Consumers vs. shoppers, it all makes sense now
Ever wonder what the difference was between a consumer and a shopper, but were afraid to ask at the risk of a marketer spewing more jargon. Good news. Turns out consumers and shoppers are pretty much the same and have been all along.
Offering a breath of fresh air on the topic this week was Fern Grant, SVP strategic planning for MARS Advertising. She was among the marketing and shoppers insights executives who participated in the second annual SHOP conference presented by the Center for Retailing Excellence at the University of Arkansas Sam M. Walton College of Business. Grant, a psychologist who became a market researcher turned advertising executive, made the case for a holistic view that puts the “person” at the center of the discussion rather than shoving them into the “consumer” or “shopper” box depending upon where they may be along a path to purchase that is no longer linear. People who buy stuff don’t view themselves as consumers or shoppers, and if brands, retailers and agencies did the same they would be better able to leverage the wealth of insights that are now available to more effectively influence behavior.
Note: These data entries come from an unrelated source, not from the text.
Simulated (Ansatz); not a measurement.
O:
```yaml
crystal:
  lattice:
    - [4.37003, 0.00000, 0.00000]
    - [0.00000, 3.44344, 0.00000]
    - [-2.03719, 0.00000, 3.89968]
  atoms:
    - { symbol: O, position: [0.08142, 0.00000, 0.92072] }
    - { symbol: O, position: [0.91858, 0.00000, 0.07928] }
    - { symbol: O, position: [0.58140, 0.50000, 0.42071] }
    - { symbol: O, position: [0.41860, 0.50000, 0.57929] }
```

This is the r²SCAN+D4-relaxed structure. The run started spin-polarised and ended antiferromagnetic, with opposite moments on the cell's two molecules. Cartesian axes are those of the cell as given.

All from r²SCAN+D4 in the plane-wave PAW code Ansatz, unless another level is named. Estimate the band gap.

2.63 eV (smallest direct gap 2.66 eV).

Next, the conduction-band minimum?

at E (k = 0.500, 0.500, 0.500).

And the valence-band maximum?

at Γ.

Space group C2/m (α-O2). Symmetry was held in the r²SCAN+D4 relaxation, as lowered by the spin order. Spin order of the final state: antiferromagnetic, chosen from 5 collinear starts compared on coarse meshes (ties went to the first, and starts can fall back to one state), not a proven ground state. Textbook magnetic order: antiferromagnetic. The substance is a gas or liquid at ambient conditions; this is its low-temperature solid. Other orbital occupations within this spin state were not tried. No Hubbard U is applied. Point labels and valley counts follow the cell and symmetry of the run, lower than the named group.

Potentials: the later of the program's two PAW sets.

“Shopper marketing is about change and getting the shopper to do something she isn’t currently doing,” Grant said. Insights gleaned from data fuel the process. “Data tells me what people are doing today whereas insights tell you what they are going to do tomorrow how they might do things differently if you engage with them differently.”
While Grant used the terms shopper and consumer throughout her conversation with the several hundred people who gathered in Fayetteville for the conference, she also made the case that the distinction no longer makes sense and perhaps never did. In some respects the consumer vs. shopper view of the world arose because brand marketers viewed consumers as the universe of people they wanted to influence to buy their products. Meanwhile a new discipline emerged focused on influencing behavior inside of stores called shopper marketing. But then the distinction between where “the store” begins and ends got very blurry as it became possible to engage in shopper marketing when consumers were not physically inside a store. Today, the store is in your pocket, on a desktop or on a tablet device that didn’t exist when marketers first began differentiating between consumers and shoppers.
Doing so now gets in the way of effective strategies to influence behavior, according to Grant. Brands are focused on the universe of consumers while retailers want to understand their customers and that detracts from understanding people as human beings. For example, within the agency world there are people focused on consumers who talk about things like brand equity and consumer segmentation while those on the shopper team talk about basket, trips, trip type and list-making, according to Grant.
“It is really getting in our way of understanding who people are as human beings,” Grant said of the notion of an individual morphing back and forth between a consumer and a shopper. “Our experiences as a consumer can prompt a different shopper experience and our experience as a shopper can influence us as consumers.”
Why this matters now is because the stakes have never been higher when it comes to gleaning insights from data that can be transformed to actionable strategies to grow sales in a U.S. market challenged by demographic realities that are disturbing to CPG companies.
“This is probably the most exciting time to be in insights because the need is greater than ever before and past practices are not working,” said Phillip Chambers, head of global insights at PepsiCo.
He suggested that if shopper insights capabilities had not existed during the past 20 years the growth that brands and retailers experienced might have happened anyway because the overall market was growing. That’s not expected to be the case in the next 20 years, not in the United States anyway, so it is a good thing that, “the depth of understanding about what motivates consumers is at a point of exponential potential.”
Chambers said volume growth will be more challenging to achieve in the future due to shrinking families and commodity prices are increasing as a byproduct of globalization. Meanwhile, brands are clogging the market with an expanding array of products, but retailers are shrinking their store sizes.
Chambers contends the CPG industry is a defining moment that requires a shift from the supply chain, efficiency oriented model to one driven more by fragmented pockets of demand that requires a higher degree of speed to bring products to market and then a more dynamic feeback loop which allows for faster reaction once products are in the market.
“Major CPG companies are still anchored in an efficiency, scale and supply chain model,” Chambers said. “Some people are going to get this right, and I don’t want to have to compete against them.”